Through a combination of wetland restoration and traditional Hawaiian agricultural practices the Nature conservancy worked to restore the He‘eia wetlands.
This intervention focused on the restoration of 405 acres of wetland and the implementation of traditional Hawaiian agricultural practices in surrounding areas. The goal was to restore the natural ecosystem functions of the wetland where 8 streams intersected with the largest bay of the main Hawaiian islands. The intervention focuses on limiting sediment and nutrient run-off while also minimizing local flood risk. This included the removal of invasive red mangroves (Rhizophora mangle) which had lead to increased sedimentation at the mouth of the streams. The removals and restorations were executed with the assistance of over 1,000 volunteers from the local community.
Overview of context and outcomes:
This wetland is highly important to the local community and its restoration was able to support cultural practices as provide food and clean water for the community. This is part of a wider decades long effort to protect this important site. It is located next to the 88-acre ancient He‘eia fishpond which receives protection from the wetland and has been supported through this project.
This wetland restoration works to minimize the impacts of coastal flooding which jeopardizes important cultural and historic structures. The restored landscape reportedly is better able to handle the increased water flows due to rising sea levels linked to climate change.
The interventions removal of invasive species and restoration efforts have supported the improvement of habitat quality for local estuarian species. The project has also reduced the amount of sediment and nutrient run-off that occurs in the bay which is reportedly helping coral reefs which had been degraded in recent years due to the outflows of the streams.
This project has worked to empower local indigenous groups and has relied heavily on traditional and ecological knowledge in the restoration. The intervention works to protecte the culturally significant He‘eia fishponds and support the livelihoods for local fishermen who depend on the bay.
This project is co-managed by the Nature Conservancy and the community-based nonprofit Kako‘o ‘Ōiwi. Together they work to manage a diverse group of local stakeholders surrounding the wetlands.
This project was funded by the National Coastal Resilience Fund which administers US National Oceanic and Atmospheric Administration funding through the National Fish and Wildlife Foundation.

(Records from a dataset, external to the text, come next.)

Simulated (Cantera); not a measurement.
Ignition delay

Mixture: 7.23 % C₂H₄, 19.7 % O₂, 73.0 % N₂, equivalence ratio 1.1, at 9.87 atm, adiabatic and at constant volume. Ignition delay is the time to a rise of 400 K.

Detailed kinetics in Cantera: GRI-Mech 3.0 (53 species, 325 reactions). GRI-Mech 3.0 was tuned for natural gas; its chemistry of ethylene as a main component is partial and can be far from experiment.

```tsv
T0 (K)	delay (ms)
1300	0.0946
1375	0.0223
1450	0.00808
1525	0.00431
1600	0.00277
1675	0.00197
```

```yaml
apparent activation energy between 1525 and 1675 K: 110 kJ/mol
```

This project has implemented robust monitoring through a Before-After-Control-Impact (BACI) monitoring framework. This allows for direct comparisons of the effects of interventions at the study site to evaluated the effectiveness of them in practice.
The project required significant collaboration, as the streams still had to support local agricultural practices. This meant there were limitations on the scope that the restoration project could have.